Scheuttler said dilapidated, abandoned and burned out buildings pose their own unique threats to public safety. “Children go in there to play and they can get hurt,” he said.
Injuries are not the only risks with those buildings Scheuttler said, adding that abandoned buildings can become home to illegal activities such as meth cook sites.
“That’s a big problem too, especially with these homes in the remote parts of the county that are burned out,” he said. “The front door may be closed but they may have the back door kicked in.”
Scheuttler said that while these problems are obvious with abandoned or burned out properties, his department cannot just go in and clean them up when a complaint is first filed, there are legal steps that must be followed before action can be taken on the property.

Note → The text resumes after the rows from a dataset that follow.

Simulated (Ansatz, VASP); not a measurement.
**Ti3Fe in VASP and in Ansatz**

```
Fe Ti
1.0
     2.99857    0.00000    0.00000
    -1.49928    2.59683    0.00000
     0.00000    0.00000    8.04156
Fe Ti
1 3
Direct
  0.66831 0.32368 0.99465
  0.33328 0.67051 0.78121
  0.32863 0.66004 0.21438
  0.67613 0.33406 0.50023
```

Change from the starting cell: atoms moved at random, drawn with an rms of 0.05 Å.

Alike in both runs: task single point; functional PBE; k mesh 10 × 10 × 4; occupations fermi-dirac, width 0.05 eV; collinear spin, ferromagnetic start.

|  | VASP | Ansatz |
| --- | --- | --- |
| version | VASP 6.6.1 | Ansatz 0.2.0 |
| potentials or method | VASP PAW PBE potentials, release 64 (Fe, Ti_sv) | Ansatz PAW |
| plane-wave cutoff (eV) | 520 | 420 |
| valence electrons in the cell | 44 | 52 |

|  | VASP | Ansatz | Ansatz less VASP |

When a complaint is filed, he said, the Planning Office must attempt to make contact through certified mail, door knockers, telephone and other means and they must be able to show that all attempts at communication have failed or that the property owners are unwilling to correct any issues.
“Once you take it to the Planning Commission you are look at 90 to 120 days out (from the original complaint), and that is the shortest amount of time,” Scheuttler said.
Sometimes, even when all the steps are followed, Scheuttler said some property owners are still unwilling to correct the code violations on their land.
There is a legal remedy available to the County if a property is in violation and the owner either cannot be found or refuses to clean up the property.
State law allows for local governments to have the property cleaned up and send a statement to the owner itemizing the cost of the cleanup. If the owner fails to reimburse the county within 60 days, the county then has the right to put a lien on the property for the amount of the cost of the cleanup.
“It is a long, long, drawn out process,” Scheuttler said. “We want to make sure we don’t infringe on anyone’s rights.”
Scheuttler said that the county has cleaned up three properties this year — one in Lynn Valley, one in upper Stoney Creek, and one in Valley Forge — and attached liens on the property for the cleanup.